Chuck Carona, who today is the dean of the college of education at Dallas Baptist University, was number 87 that season. He played defensive back and remembers — perhaps more clearly than he remembers that first night — the first practice season.

“We started two-a-days in August. Our helmets were very different than what they have today. We practiced in these hot long-sleeved cotton jerseys. No mesh or cooler materials like you have today,” he says. “But we didn’t care. We were just excited.”

Lake Highlands High had been around just a couple years, so in ’61 the sophomores were the upperclassmen. That meant Carona and his teammates during the 1961 season were 14 and 15 years old, but they played against mostly juniors and seniors.

“We did pretty well, considering. That first year the Wildcats won seven, lost two and tied one.”

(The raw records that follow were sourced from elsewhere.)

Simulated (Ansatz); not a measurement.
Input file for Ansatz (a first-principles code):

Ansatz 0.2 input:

A few years ago, Carona says, he received a tour of the impressive Wildcat-Ram stadium from friend Bob Iden, retired LHHS principal. Carona says he still follows LHHS football and plans to catch a game or two this fall.

He recalls that his Wildcats team played and practiced at a stadium on Greenville Avenue. While much has changed over the years, he says, the spirit that surrounds the high school and athletics program has not.

“That’s what makes Lake Highlands so special. There is this tight-knit small town feel — a community spirit around the school and the teams that never seems to change.”